8080_Diver earned 50 total points
ID: 24848494
I have done this in Teradata, DB2, and SQL Server and there are variations between them as to how to do it.  (Teradata has the best options, by the way. ;-)
Essentially, if I hunderstand your stated approach, it is going to be the appropriate one.
First you need to determine the way you want to break the data (deciles, quartiles, percentiles, or something else).  Having done that, you have to define a way of identifying the whatever-ile that a row falls into.
For example, you could order the the rows by SalesThisMonth, use a Rank() function to add a temporary sequence number, and then use (Rank() modulo N) [where N is the number of rows divided by 4 for quartiles) for each row to break the set into the desired quartile subsets.
The Good News is that SQL Server 2005/2008 have a Rank() function and you can get the number of rows fairly easily.  So, all you have to do is create some subqueries to get this done. ;-)

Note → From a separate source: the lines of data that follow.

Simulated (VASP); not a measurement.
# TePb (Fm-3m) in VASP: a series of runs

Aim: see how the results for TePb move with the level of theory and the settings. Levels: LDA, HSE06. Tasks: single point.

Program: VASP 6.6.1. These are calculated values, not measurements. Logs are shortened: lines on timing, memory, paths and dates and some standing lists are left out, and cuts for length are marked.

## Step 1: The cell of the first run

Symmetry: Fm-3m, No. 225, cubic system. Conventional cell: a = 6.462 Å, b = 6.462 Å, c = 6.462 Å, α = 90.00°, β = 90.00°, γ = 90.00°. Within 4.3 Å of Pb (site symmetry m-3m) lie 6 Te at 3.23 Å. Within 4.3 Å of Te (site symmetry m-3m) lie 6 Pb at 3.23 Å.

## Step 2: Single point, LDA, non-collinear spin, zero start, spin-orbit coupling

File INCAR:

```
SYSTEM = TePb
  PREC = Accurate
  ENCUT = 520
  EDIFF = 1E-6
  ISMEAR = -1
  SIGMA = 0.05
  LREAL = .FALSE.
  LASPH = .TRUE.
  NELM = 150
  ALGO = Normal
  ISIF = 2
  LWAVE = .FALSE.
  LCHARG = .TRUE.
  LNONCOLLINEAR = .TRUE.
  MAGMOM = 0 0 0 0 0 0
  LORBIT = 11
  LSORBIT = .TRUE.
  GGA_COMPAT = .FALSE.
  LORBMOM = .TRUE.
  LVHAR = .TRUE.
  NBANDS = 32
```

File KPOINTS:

Now, as to the aggregation of the data based upon the subsets, that is where you have another decision to make.  You will probably want to partition the data before you do the aggregations if you want the calculations to be done by whatever-ile.  In other words, if you wwant the aggregations to be within, for instance, the quartiles but, if you want to have the aggregations done accross the full dataset, then you need to do some aggregations before you create the subsets.
Hope that helps.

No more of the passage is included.